The Town of Taos, in north-central New Mexico, is also home to an unusual mystery: a resident hum of unknown origin, the so-called “Taos Hum.”
A variety of theories have been offered as an explanation, ranging from the mundane to the fantastic, the psychological to the paranormal. Stoned hippies, secret government mind control experiments, underground UFO bases and everything in between have been blamed.
The hum seems to have first been reported in the early 1990s. Joe Mullins, a professor emeritus of engineering at the University of New Mexico, conducted research into the Taos Hum. Based on a survey of residents, about 2 percent of the general population was believed to be “hearers,” those who claimed to detect the hum. Sensitive equipment was set up in the homes of several of the “hearers,” measuring sounds and vibrations but after extensive testing nothing unusual was detected.
The research revealed, however, that there was not a single identifiable Taos Hum but instead several different ones that people reported; some describe it as whir, hum or buzz. The fact that not everyone heard the same thing was puzzling, and suggests that they may have been reporting subjective experiences instead of objective sounds.
Explanations have been offered ranging from secret experiments in Los Alamos, New Mexico, top-secret military flight activity, electromagnetic vibrations emitted by Taos Mountain, or even low-flying alien spacecraft over the night skies.
Not everyone can hear the “mountain song,” in fact, only about two percent of the population can pick up this strange audio phenomenon.

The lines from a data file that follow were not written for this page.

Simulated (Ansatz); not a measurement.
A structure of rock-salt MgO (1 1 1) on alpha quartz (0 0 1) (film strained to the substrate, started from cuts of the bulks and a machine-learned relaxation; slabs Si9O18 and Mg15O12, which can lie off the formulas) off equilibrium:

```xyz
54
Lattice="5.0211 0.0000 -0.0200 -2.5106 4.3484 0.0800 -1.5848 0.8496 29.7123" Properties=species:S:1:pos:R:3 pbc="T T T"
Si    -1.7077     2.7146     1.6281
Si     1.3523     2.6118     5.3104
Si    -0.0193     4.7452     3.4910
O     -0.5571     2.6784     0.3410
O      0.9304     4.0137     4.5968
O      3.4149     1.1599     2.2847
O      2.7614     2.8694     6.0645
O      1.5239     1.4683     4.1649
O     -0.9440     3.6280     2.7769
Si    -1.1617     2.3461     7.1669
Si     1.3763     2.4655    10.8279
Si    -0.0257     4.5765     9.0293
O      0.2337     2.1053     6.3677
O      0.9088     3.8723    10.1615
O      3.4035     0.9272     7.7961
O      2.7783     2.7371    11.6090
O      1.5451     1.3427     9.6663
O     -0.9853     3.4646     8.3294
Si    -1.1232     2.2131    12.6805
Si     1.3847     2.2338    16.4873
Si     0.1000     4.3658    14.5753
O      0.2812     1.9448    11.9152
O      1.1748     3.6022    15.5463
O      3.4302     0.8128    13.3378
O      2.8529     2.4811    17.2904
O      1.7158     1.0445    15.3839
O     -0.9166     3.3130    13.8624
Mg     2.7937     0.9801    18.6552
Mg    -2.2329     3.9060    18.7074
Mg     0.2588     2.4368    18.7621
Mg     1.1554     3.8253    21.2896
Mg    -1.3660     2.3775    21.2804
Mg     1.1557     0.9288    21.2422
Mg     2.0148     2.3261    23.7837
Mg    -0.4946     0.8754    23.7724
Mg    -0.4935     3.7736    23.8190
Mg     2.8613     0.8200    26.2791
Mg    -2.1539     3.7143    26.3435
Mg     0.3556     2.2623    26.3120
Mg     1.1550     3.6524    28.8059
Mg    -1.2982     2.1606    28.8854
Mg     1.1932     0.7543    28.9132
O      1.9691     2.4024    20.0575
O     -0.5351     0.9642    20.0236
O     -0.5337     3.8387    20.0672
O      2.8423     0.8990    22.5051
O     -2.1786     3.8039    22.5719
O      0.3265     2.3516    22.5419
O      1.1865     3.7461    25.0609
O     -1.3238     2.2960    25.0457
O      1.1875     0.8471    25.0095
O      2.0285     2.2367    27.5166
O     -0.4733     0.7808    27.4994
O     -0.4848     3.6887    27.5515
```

Looming out of the Taos mountain range is a peak known as El Salto. It was this peak, which was reflecting the scarlet colors of the setting sun, that caused the first settlers in the valley to name the entire range Sangre de Cristo – “The Blood of Christ.” This majestic peak has seven waterfalls that cascade down its side in summer and form giant ice sculptures in the winter. For generations, the people of the area have considered El Salto to be a holy mountain that baptizes the valley with its singing waters. Behind many of the waterfalls are caves of different shapes along the various elevations of El Salto peak. These caves will catch the sounds of the cascading waterfalls and echo them across the valley.
People who can hear it describe feeling blessed and comforted by the low-frequency noise. Others do not have such a pleasant experience. Some tell of hearing a low rumbling or buzzing sound, while others describe it as sounding like a distant diesel engine. In many of these cases, people who have heard it also say that the sound is maddening, drives them crazy, and interferes with their sleep. More severe complaints also included pressure on the ears, headaches, and nosebleeds. Of those who complain of the constant humming noise, they also say that it does not sound like a natural phenomenon, often starts abruptly, and heard more after sunset and in the middle of the night than during the day.
Taos is not alone with its “hum.” Other places around the world have also reported the same phenomenon in Bristol, England; Bondi, New South Wales, Australia; and on the Big Island of Hawaii. New Zealand has the Auckland Hum and in Indiana, people hear what is known as the Kokomo Hum.